This is not so much a rant as a desperate plea to the dumbass waiters of the world.
A few months back, I started dating a girl from school. As a good, conservative Southern boy, I bought dinner (or whatever) the first dozen or so times we went out. No problem. Eventually, though, we got to that point in the relationship where we were hanging out so often and doing so much stuff together that I simply couldn’t afford to foot every bill–as a broke law student, I realized that we were either going to start going Dutch or I was going to give up my apartment and start living in my truck. I mentioned it to her, she wondered why I hadn’t earlier, and life was good. Unless it was some kind of “special occasion,” we agreed to act like grownups and pay for our own freakin’ burritos.

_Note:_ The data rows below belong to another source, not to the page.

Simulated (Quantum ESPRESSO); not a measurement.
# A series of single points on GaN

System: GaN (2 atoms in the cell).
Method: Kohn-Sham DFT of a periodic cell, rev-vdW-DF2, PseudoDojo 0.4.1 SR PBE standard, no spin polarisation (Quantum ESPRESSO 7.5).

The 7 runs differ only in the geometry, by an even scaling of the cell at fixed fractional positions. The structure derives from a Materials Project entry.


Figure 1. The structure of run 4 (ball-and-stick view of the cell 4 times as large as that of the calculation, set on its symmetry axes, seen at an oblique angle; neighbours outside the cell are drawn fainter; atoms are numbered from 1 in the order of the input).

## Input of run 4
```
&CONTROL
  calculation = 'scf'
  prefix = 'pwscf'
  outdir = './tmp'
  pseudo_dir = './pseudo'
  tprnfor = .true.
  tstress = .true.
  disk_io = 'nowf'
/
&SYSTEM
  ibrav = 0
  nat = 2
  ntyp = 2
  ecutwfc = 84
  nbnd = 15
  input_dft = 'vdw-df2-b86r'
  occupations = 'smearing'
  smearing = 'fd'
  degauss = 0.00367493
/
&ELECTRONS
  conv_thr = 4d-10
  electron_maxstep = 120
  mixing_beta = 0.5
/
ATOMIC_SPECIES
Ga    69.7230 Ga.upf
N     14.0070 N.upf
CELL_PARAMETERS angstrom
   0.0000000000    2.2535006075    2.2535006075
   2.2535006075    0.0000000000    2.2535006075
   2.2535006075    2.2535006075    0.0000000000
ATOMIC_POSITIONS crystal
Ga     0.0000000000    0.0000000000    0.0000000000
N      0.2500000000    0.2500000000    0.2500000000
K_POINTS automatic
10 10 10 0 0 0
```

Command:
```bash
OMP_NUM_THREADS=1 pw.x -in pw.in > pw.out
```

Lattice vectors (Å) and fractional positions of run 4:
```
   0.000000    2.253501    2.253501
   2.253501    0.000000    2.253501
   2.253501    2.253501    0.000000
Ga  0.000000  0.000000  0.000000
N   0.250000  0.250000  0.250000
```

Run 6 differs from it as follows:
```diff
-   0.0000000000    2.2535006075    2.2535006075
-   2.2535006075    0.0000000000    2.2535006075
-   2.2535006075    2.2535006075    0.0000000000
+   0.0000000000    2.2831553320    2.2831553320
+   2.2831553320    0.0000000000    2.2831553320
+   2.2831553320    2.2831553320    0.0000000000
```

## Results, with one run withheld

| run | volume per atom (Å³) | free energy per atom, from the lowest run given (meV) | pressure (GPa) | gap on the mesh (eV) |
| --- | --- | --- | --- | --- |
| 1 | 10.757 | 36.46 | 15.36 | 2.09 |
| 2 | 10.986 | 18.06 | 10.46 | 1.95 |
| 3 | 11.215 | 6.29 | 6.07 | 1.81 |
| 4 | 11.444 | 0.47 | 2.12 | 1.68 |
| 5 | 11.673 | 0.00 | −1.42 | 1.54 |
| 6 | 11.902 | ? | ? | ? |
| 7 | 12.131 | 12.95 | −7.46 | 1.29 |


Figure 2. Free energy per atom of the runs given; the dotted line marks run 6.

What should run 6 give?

If only it were that easy. Probably 50% of the time we go out to eat, the waiter/waitress plops the check down in front of me without asking whether that’s appropriate. I am then put in the awkward position of either negotiating a split with my girl, asking the waiter to divy up the check, or just paying the damn bill. As a good, conservative Southern boy without a lot of dough, I don’t really want to do any of those things. What I really want to do is scream and pull out Monica the Idiot Waitress’s hair.
Yes, Monica, we are together. Yes, Monica, we hold hands and giggle and coo and do all of that other ridiculous crap that people do on dates. And yes, Monica, we want separate checks.
It’s not difficult at all to just ask us if we want one check or two. So do it. Please. I will be happier, your tip will be larger, and my blood pressure will go way down.